Post by David Seago on Oct. 12, 2008 at 11:22 am |
October 12, 2008 11:22 am

TNT business columnist Dan Voelpel seems to assign a major share of the blame for today’s financial meltdown to the Clinton administration, judging from his column today.


That’s a far too simplistic view of the factors behind America’s greatest financial crisis since the Depression.


It is true that Congressional Democrats and perhaps the Clinton White House spurred Fannie Mae and Fannie Mac to help make home ownership more available to low-income Americans who, almost by definition, were poor credit risks.


The Wall Street Journal’s editorial page and other conservative critics have repeatedly blamed much of the subprime mortgage crisis on the actions of the two mortgage finance giants, explicitly fingering Democrats for causing today’s mess.

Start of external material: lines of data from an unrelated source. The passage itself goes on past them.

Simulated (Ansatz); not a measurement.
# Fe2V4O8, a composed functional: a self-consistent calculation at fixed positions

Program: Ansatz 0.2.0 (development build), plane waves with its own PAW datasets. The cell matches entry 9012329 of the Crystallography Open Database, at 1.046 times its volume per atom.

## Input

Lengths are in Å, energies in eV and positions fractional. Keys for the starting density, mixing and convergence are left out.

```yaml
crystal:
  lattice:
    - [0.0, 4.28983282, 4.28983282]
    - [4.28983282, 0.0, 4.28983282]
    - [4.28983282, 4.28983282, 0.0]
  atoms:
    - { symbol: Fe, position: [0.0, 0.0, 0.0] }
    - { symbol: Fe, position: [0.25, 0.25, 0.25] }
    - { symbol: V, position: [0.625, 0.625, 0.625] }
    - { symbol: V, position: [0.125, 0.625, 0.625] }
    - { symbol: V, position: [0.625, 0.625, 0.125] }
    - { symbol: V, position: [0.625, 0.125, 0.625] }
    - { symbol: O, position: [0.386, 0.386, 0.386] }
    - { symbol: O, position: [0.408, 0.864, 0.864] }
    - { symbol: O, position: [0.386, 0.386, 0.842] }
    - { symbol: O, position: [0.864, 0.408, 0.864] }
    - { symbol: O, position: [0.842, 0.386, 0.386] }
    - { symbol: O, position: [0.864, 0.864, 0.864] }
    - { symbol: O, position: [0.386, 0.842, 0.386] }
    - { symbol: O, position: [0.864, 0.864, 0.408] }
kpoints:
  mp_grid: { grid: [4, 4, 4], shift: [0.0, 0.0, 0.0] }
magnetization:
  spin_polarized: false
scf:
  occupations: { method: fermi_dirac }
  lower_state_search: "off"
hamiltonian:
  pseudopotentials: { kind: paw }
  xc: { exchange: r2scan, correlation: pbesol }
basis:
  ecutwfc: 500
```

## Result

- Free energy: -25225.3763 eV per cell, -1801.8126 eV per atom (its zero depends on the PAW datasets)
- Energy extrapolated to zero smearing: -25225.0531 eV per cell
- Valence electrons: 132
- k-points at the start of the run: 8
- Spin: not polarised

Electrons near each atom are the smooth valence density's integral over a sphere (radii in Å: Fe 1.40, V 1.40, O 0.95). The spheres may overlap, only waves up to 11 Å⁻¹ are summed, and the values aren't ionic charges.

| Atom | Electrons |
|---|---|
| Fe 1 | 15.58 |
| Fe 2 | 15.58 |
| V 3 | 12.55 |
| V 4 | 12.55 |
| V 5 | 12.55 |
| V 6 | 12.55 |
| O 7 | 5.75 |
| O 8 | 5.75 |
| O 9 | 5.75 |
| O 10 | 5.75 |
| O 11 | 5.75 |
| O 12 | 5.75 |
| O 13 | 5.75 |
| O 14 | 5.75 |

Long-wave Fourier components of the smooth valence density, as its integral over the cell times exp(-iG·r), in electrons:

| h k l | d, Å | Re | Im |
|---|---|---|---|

For a factual rebuttal, see this excellent McClatchy Newspapers analysis that appeared in the TNT’s print edition today. Bottom line:


Federal housing data reveal that the charges aren’t true, and the private sector, not the government or government-backed companies, was behind the soaring subprime lending at the core of the crisis.


In retirement, I’ve had time to absorb the daily coverage and commentary on the crisis from both The New York Times and the Journal as well as other news sources.


What strikes me is how seldom the conservative camp acknowledges that simple greed — or at best a heedless pursuit of greater profit, unchecked by adequate regulation — got us into this mess.



One of most striking stories of the past week was the Times’ front-page look at former Federal Reserve chairman Alan Greenspan’s culpability for today’s market woes.


Even the Journal now faults Greenspan — long revered by Wall Street — for keeping interest rates too low for too long, thereby fueling the housing bubble. But the Oct. 8 Times report shows how Greenspan used his considerable stature and clout to block regulation of the exploding market in derivatives.


The sudden collapse of the market in these complex and risky financial instruments triggered the current crisis. But there had been plenty of warnings about the dangers:


George Soros, the prominent financier, avoids using the financial contracts known as derivatives "because we don’t really understand how they work." Felix G. Rohatyn, the investment banker who saved New York from financial catastrophe in the 1970s, described derivatives as potential "hydrogen bombs."


And Warren E. Buffett presciently observed five years ago that derivatives were "financial weapons of mass destruction, carrying dangers that, while now latent, are potentially lethal."



But Greenspan cheered them on, staunchly fending off calls for regulation.


"What we have found over the years in the marketplace is that derivatives have been an extraordinarily useful vehicle to transfer risk from those who shouldn’t be taking it to those who are willing to and are capable of doing so," Mr. Greenspan told the Senate Banking Committee in 2003. "We think it would be a mistake" to more deeply regulate the contracts, he added.


A year later, Greenspan, still worshipped as the oracle on the economy, declared that derivatives had largely tamed market risks:


"Not only have individual financial institutions become less vulnerable to shocks from underlying risk factors, but also the financial system as a whole has become more resilient."



Today, as his legacy of leadership looks more like ideological blindness, Greenspan insists that greed, not a lack of regulation, is to blame.


But the frailty of human nature is exactly why we need laws and regulations, speed limits and stop signs.


There is plenty of blame to go around for today’s global economic disaster. Greenspan was only one major culprit. Millions of Americans who unwisely bought homes they couldn’t afford or tapped their home equity to buy new cars and big-screen TVs should have known better.


But the truth is that the markets failed, and they failed because regulation was not strong enough to curb the excesses of the profit motive.


Capitalism isn’t dead, but it’s in intensive care. After the elections in November, our leaders in the White House and Congress are going to have to construct a new regulatory regime for the markets.


It would be a mistake to let the pendulum swing too far toward the “dead hand” of over-regulation. But now we’ve learned the hard way that slavishly following the gospel of free markets without somebody playing traffic cop is a sure path to disaster.